#15074 Reply

Dianne Adkins

Hi! Lots of players starting to play two strings think it takes playing ‘harder’ to get two strings. This is the first myth I would like to dispel for you as you start working on double-stops. (playing two strings) Since our first instinct is to play heavier, I ask my students to imagine playing the double-stop notes softly, quietly. Try to get a good sound on two strings without pressing the bow. In truth, it is a matter of correct bow angle, not bow weight, when trying to hit two strings at once.

If you have music that has double strings, remember the first step in tackling any challenge in your music is to separate the hands. So that means take away the fingering and play only the open strings. At first, just look at the bow as you try to play two strings. You are getting accustomed to the location of plaything them together. You have spent all this time trying NOT to hit two strings. Now you must break that rule. Sometimes this is the hard part at first. Once you get a feel for where your bow needs to be to hit two strings, play the open strings with the written bowing and rhythm. You may need to repeat many times to feel comfortable.

If you can easily locate two strings and play the open strings with the written bowing and rhythm, try adding fingers back now. Remember to play quietly while still maintaining a good tone.

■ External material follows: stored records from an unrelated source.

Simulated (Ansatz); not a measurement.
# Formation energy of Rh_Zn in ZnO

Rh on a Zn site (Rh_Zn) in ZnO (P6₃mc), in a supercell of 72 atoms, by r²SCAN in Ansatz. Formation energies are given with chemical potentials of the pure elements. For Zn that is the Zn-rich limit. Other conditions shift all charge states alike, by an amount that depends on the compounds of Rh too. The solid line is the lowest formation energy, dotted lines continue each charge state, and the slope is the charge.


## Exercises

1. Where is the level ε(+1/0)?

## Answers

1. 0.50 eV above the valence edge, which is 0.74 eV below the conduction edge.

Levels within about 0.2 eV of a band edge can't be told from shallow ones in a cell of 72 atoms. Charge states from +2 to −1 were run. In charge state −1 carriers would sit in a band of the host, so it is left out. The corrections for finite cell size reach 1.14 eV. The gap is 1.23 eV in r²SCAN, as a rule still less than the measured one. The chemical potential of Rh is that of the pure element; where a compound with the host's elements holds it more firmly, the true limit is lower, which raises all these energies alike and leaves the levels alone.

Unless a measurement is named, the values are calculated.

Here are two more tips about playing multiple strings:

1. When you want to play triple-stops, depending on the era in which the music was written and the desired style, sometimes you will roll the bow to play each not individually. But when you are supposed to play a more chord like note, you will find it difficult to hit all three strings together. We are not expected to do that, although some of the more virtuoso pieces may seem to be played all strings at once because it’s going by so fast. So here is what you’re supposed to do. Play the bottom two notes, starting at the frog, using about 1/4 of your bow. Then play the top two notes using the rest of your bow. If you have repeated triple-stops, save your bow, you’re probably going to be playing them all DOWN bow. Remember ‘two and two’, meaning play the bottom two strings first, then the top two strings. So we split them up.

2. Sometimes, whether double- or triple-stops, it is hard to get the fingers on the string between switching notes on multi-strings. The trick is, you do not need to place the fingers down at the same time. In triple string notes, place fingers for the bottom two strings, then place the fingers for the top two strings as you play. For double stops, place fingers in succession. Try placing the bottom string finger first, then the top string finger. Try the reverse. Feel this action as one hand motion once you decide the order in which you will place the fingers. But remember, you don’t have to place them both at once. You can ‘roll’ / place fingers in almost an instant. This is helpful because both hands then, while playing double-stops can think of their tasks as one motion, one note being played, even while two notes are being played together. I hope that makes sense!

If you have more specific questions about the double-stops you are playing in your piece, feel free to ask about them!